CNC in the town hall. Early days.
The owner of the Naaz Bar decided he wanted to make more money. We arrived one Sunday to find he had built some rooms in the hall we were meeting in. The walls were made of plywood and didn’t go all the way to the ceiling. We could hear everything that went on in the rooms, including the clearing of nostrils and throats. In the middle of our meetings, someone would shout out for “chai!” or “garam pani!” The hall was way too small with the additional rooms. One Sunday, when it got really bad, Tony announced, “I’m not sure where we will be next week, but we aren’t coming back here.”

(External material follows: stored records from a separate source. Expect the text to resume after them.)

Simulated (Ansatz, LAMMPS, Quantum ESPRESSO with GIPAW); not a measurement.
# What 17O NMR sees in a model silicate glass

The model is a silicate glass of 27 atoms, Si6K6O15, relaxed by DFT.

During that week, we met Ajay Mark (Head of P.E at Woodstock School) who introduced Tony to the Mayor of the Town Hall. He gave us permission to use it on Sunday mornings. It was old, dusty and HUGE! We got in there, painted it and made it look nice with banners and flags. Our first meeting was a real celebration. We had so much room to dance around and we loved that the overhead projector didn’t bounce up and down when little Bhimla did her bouncy bunny dance. There was just one restriction, which we kept forgetting about. When we danced in the back right corner, debris would fall into the room of the lady who lived below. She would come up during the worship, quite irate, with her head covered in dust and tell us AGAIN not to dance on her roof.
A few Sundays before we moved, James Barton (Doctor of Science) and Chandra (a “coolie labourer” with one year of education) were ordained into eldership. It was amazing. It was a beautiful picture of God’s call being on level ground. Education and background had nothing to do with it. Both were qualified in character and call and we were thrilled. It was the beginning of a wonderful eldership team.
” Community of Nations” was growing in number and in passion and it was looking like its name. We had no idea where the people were coming from. It wasn’t just unusual to have so many nationalities together. It was more unusual to see people from different castes of India, loving each other with no barriers or bars. The rich and privileged served those who were untouchables and those from much less privileged backgrounds served with no sense of obligation. It was amazing for us to watch.
Something we learnt very early in our journey together was this : The only difference between the rich and the poor, is money.
Life was getting busy. Friends invited friends and the community was growing. There were people from just about every walk of life coming into our lives. There were international staff and students from Woodstock School who were highly educated. There were also tribal people from remote villages who were illiterate. Somehow we managed to communicate. Our main language was love and it wasn’t just verbal. It was tangible. We really loved each other.
Within weeks of arriving in India, God did an amazing thing in my South African heart. We were driving around and I was struggling with thoughts I never knew I had. It was as if I was better than the people on the street. We weren’t equal. I was here to help them. They were all in one big box; all part of the mass of humanity. No one stood out. They all looked the same. I never considered myself to be a racist. I had friends of all colours and nationalities, but there was still something there; like a deep root. It was affecting the way I was seeing the masses. I could see crowds but not individuals. I cried out to God. I told him I could not and did not want to live with such thoughts.
Then I saw a man riding on his bicycle next to our car. I looked at his face. I saw what he was wearing. I took a long hard look at his feet. I suddenly saw him as a father; as a husband going home to his wife. I tried to imagine what he had been doing all day. I wondered what his dreams might be about. It was a revelation.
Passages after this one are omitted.